Revised Common Lectionary Page for 24 October 2010 (22nd Sunday after Pentecost, Year C)

Joel 2:23-32 and Psalm 65Sirach 35:12-17 or Jeremiah 14:7-10, 19-22 and Psalm 84:1-72 Timothy 4:6-8, 16-18Luke 18:9-14

This week’s brief gospel reading, because isolated from the parables around it, made me ponder a verbal connection that I’d not paid much attention to.  For whatever reason, when in the past I’ve thought about the parable of the tax collector and the Pharisee, I’d always thought either of the “sinner’s prayer” that the tax collector is known for (I realize that many traditions call it the “Lord have mercy” or “kyrie eleison” prayer) or the contrast between the two men, but this time I noticed the ending of the parable, the punchline that accompanies some but not all of Jesus’ parables.

“I tell you that this man went down to his home justified rather than the Pharisee. For everyone who exalts himself will be humbled, but he who humbles himself will be exalted.” (18:14, NET)

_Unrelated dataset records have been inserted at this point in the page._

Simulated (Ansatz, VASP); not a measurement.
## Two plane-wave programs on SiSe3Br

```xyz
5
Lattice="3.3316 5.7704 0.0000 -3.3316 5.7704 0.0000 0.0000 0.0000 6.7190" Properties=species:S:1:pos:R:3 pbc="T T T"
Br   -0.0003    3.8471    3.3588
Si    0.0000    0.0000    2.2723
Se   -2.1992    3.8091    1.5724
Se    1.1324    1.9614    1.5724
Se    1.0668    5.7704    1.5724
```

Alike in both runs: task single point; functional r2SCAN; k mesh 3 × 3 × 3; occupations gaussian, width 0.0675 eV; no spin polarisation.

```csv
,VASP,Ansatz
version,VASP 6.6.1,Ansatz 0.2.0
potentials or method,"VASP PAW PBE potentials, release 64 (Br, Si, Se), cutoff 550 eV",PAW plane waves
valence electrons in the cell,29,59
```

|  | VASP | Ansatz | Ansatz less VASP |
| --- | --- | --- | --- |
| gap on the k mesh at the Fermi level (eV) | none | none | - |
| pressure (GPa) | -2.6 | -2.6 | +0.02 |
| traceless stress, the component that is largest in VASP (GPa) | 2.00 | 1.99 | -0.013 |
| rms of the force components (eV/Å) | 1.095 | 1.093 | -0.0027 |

When pressed to explain the concept of justification, I normally would stick within judicial categories, noting the judge’s-decision character of the category and noting as well its resonance with classical ethical texts.  But in this text, Jesus pairs it not with a statement about right standing with God or with a declaration of good moral character but with statement involving location.  One who exalts himself, who performs the reflexive action of lifting one’s self up, is the one who will be humbled, while the one already humble will be exalted.  In characteristic Lukan fashion, this brief saying blurs conventional lines between the “spiritual” and the “political” so that both the Pharisee’s social capital and his stiff neck could be at stake, just as the tax collector’s status as target of Zealotry and his private contrition are likely on the table.  But at any rate, the idea that justice is itself a sort of elevation reveals nicely that the “justice” that the prophets and that Jesus (himself the greatest of prophets) speak and write of is not the iron-clad enforcement of contracts, the sort of thing that Anselmian pictures of atonement focus so strongly upon and that Charles Dickens so often found monstrous, but a sort of dikaiosyne that, because of an abounding and abundant grace, can in fact elevate “whosoever believeth” without necessarily throwing others down.

I realize as I write this that I’m flying in the faces both of those concerned with social justice and those who have a strong sense of double-predestination.  And although one objection has more to do with the earth that breathing people inhabit and the other with the world that folks inhabit after they’ve stopped breathing, I think both objections at least need to exist in tension with big claims like this one in Luke.  Certainly the New Testament is no stranger either to the idea that those who proudly assert themselves as lords of the earth will face their day of judgment (cf. the Magnificat) or to the idea that there will be spiritual powers resisting Christ until they are thrown down (cf. the closing chapters of Revelation).  But I’m inclined, against both objections to extrapolate from those realities some sort of prior mathematical quota that will not be satisfied save with the completion of a certain degree of mortals’ suffering.  I’m aware both of the Marxists’ arguments (and remember that the Marxists are some of the sharpest theorists about Capitalism) about the finitude of the world and the infinity of the desires of the warring classes; and I’m aware of the trilemma that predestination treatises lay forward about saving none, saving some, and saving all.  But once again, as the disciple of Walter Brueggemann that I’ve become, I tend to read such statements as this one, that seem to extend offers of divine grace as far as those being saved will take them, as serious statements rather than hyperbole or wishful thinking or anthropomorphism or whatever the “don’t believe what the text seems to be saying” device of the season happens to be.

That digression out of the way, this text stands as a reminder for the Church as we approach the season of Advent that humility, properly conceived of as knowing one’s place in the schemata of creation and redemption, is a central virtue for the Christian witness not because God wants us to feel like crap about ourselves but precisely because our mission, to tell truthfully the gospel of Christ and thus to make disciples of the King, is entirely too important to lose a grasp on the truth, namely that those preaching salvation are also those being saved.  May our eyes remain open, looking now in the mirror at our sinfulness, then on the world languishing and waiting for the truth, then perhaps once more, lest we confuse ourselves with the King whom we proclaim.